I have a dataframe that I want to subset inside a function so that only rows where both columns are either 1 or NA remain. For df:
df <- data.frame(a = c(1,1,0,NA,0,1),
b = c(0,1,0,1,0, NA),
c = c(0,0,0,0,0,0))
I want:
a b c
2 1 1 0
4 NA 1 0
6 1 NA 0
The problem I’m having is I have many columns with names that change. So this works well:
subset(df, (is.na(a) | a == 1) & (is.na(b) | b == 1))
but when column names ‘a’ and ‘b’ become ‘d’ and ‘f’ during the operation of the function it breaks. Specifying by column index works more robustly:
subset(df, (is.na(df[,1]) | df[,1] == 1) & (is.na(df[,2]) | df[,2] == 1))
But is cumbersome, and if a previous processing step messes up and column ‘c’ ends up before ‘a’ or ‘b’ I end up subsetting by the wrong columns.
I also have another dataframe that specifies what the column names to subset by will be:
cro_df <- data.frame(pop = c('c1', 'c2'),
p1 = c('a', 'd'),
p2 = c('b', 'f'))
pop p1 p2
1 c1 a d
2 c2 b f
I would like to be able to extract the column names from that dataframe to use in my subset function, e.g.:
col1 <- cro_df[cro_df[,'pop']=='c1', 'p1']

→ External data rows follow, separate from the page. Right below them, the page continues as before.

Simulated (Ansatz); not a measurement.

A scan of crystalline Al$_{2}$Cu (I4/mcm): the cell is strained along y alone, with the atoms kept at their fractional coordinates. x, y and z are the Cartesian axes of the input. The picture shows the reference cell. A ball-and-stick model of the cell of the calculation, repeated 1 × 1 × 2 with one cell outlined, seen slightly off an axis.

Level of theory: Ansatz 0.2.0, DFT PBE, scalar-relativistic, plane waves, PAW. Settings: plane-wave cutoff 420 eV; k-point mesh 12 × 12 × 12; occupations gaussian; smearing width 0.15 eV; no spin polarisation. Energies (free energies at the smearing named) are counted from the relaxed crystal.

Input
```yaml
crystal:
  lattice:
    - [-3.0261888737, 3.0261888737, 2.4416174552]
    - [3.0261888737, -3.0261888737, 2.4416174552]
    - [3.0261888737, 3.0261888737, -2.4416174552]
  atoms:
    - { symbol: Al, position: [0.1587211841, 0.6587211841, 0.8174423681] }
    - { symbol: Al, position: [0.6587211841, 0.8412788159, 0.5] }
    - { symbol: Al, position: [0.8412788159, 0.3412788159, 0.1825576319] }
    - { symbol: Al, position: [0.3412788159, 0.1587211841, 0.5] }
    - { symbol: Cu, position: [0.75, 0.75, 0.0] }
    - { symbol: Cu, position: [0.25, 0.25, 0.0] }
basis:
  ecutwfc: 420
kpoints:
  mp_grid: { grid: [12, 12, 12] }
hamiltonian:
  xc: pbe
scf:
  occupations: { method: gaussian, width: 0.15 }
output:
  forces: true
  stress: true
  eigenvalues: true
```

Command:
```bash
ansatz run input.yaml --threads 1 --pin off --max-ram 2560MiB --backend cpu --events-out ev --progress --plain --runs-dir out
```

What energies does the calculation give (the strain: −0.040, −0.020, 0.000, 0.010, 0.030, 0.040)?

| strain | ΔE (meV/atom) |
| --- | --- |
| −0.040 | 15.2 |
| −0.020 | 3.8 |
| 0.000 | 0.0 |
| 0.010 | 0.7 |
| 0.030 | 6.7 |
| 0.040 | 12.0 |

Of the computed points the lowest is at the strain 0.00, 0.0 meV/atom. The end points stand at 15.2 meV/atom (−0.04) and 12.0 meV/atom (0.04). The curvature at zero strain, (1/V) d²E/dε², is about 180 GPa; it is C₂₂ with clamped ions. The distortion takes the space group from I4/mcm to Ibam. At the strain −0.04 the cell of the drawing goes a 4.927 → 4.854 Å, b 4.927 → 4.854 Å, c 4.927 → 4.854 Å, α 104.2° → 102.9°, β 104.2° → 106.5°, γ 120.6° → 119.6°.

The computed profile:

subset(df, is.na(col1) | col1 == 1)
This returns an empty dataframe. I have tried turning col1 into a symbol and a factor with no success:
subset(df, as.symbol(col1) == 1)
subset(df, sym(col1) == 1)
subset(df, as.factor(col1) == 1)
And they all return:
[1] a b c
<0 rows> (or 0-length row.names)
Is there a way I can specify my columns to subset using the second dataframe cro_df?
>Solution :
Perhaps this is a good start?
with(cro_df[cro_df$pop == "c1",],
df[ (is.na(df[[p1]]) | df[[p1]] == 1) & (is.na(df[[p2]]) | df[[p2]] == 1), ]
)
# a b c
# 2 1 1 0
# 4 NA 1 0
# 6 1 NA 0
FYI, subset is intended for interactive use, its help page says
Warning:
This is a convenience function intended for use interactively.
For programming it is better to use the standard subsetting
functions like [, and in particular the non-standard evaluation
of argument ‘subset’ can have unanticipated consequences.